The global crisis of environmental sustainability threatens the future of sport because its relationship with the natural and social world is how it survives (McCullough and Kellinson, 2019): namely the dependence on resources from the natural world to develop new technologies, and the reliance on the social world to generate growth and economic prosperity for the elite sport industry (McCullough and Kellinson, 2019).

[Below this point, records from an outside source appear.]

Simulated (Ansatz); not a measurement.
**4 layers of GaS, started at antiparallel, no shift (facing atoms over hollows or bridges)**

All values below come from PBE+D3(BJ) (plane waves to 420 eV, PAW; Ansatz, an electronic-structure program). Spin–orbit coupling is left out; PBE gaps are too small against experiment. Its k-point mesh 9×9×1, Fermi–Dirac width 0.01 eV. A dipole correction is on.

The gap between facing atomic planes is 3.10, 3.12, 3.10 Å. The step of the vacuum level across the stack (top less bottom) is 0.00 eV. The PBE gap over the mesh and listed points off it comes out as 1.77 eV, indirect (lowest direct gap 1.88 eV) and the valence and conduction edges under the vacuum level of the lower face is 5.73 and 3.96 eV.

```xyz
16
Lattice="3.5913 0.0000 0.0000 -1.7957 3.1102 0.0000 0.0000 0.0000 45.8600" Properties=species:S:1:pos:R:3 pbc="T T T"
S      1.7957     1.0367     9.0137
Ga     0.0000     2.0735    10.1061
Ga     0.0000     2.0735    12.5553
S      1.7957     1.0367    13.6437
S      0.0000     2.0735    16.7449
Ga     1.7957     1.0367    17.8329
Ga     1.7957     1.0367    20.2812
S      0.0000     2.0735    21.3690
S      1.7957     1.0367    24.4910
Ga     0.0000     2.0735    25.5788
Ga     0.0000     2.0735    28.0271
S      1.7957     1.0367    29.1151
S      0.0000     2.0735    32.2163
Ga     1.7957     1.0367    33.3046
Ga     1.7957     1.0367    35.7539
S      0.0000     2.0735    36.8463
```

Sport has a significant impact on the environment. Wilby et al. (2022) discuss the estimate that sport is responsible for 1% of global carbon emissions. Compared to the aviation industry, which contributes an estimated 3% of global emissions, the scale of sport’s environmental impact is evident. Significantly, Wilby et al.’s (2022) research found men’s elite sport contributed considerably more to emissions than their female counterparts. The higher contribution was the result of the widespread fanbases travelling to spectate, specifically at mega-events, and the economic motivations prevalent in elite men’s sport (Wilby et al., 2022).

Furthermore, the recent International Panel on Climate Change (IPCC) report (2023: C.5.4) highlights individuals, and in this case elite sporting individuals, “with high socioeconomic status contribute disproportionately to emissions and have the highest potential for emissions reductions”. Therefore, rather than just emulating their male sporting counterparts, there is potential for women’s sport to evolve their practices and grow their popularity in ways that emphasise their position as pioneers in promoting elite performance but with sustainable practice, reduced emissions and equality of opportunity. However, this does involve challenging our view of relationships between feminism and the environment.

The proposition that women and female sports might be better suited for pro-environmental practice is complex because a lot of related theory stems from traditional assumptions regarding women’s roles (Leach, 2007; Foster, 2021). More specifically, ecofeminism identifies women with their role as ‘mothers’ and ‘carers’ to highlight their connection to ‘mother earth’: roles that are seen as exclusive to women, because they have the capacity to have children (Foster, 2021). From a critical (sporting) feminist perspective, these claims are based on the stereotypical assumption that a women’s purpose is defined by her reproductive and mothering ability (Weaving, 2020).

Consequently, new relationships are needed that counter the promotion of problematic and stereotypical traditional female roles. However, these relationships must also avoid replicating liberal feminist calls for equal access to the right to develop women’s elite sport like men’s, because, while reasonable in principle, these are environmentally unsustainable and will ultimately damage the lives of more (or the world’s poorest) women than those liberated through equally developed elite sport structures.

The United Nations Sustainable Development Goals (UNSDG) (2016) are an influential international initiative emphasising how gender equality must be regarded as a prerequisite to achieving environmental goals. They underpin the idea of a symbiotic relationship between feminism and sustainability. Many sporting governing bodies now have commitment pledges to achieve the UNSDG’s. While encouraging, these pledges in governing body mission statements, often do not yet align with their own organisational practices.

Such dis-alignment, or what is often termed the ‘attitude-behaviour split’ is most notable in elite sports characterised by their constant drive for growth. This is illustrated by FIFA's (somewhat surprising) pledge to support the UNSDG’s (2016) in their ‘Vision for 2020-2023’ strategy. It focuses on making football ‘truly global’, and using football to promote social and environmental sustainability goals, by identifying current shortcomings. However, their practices do not align with the UNSDG’s (2016) pledge, and this misalignment is clearly apparent with FIFA's decision to select Qatar as the host country for the FIFA Men’s 2022 World Cup.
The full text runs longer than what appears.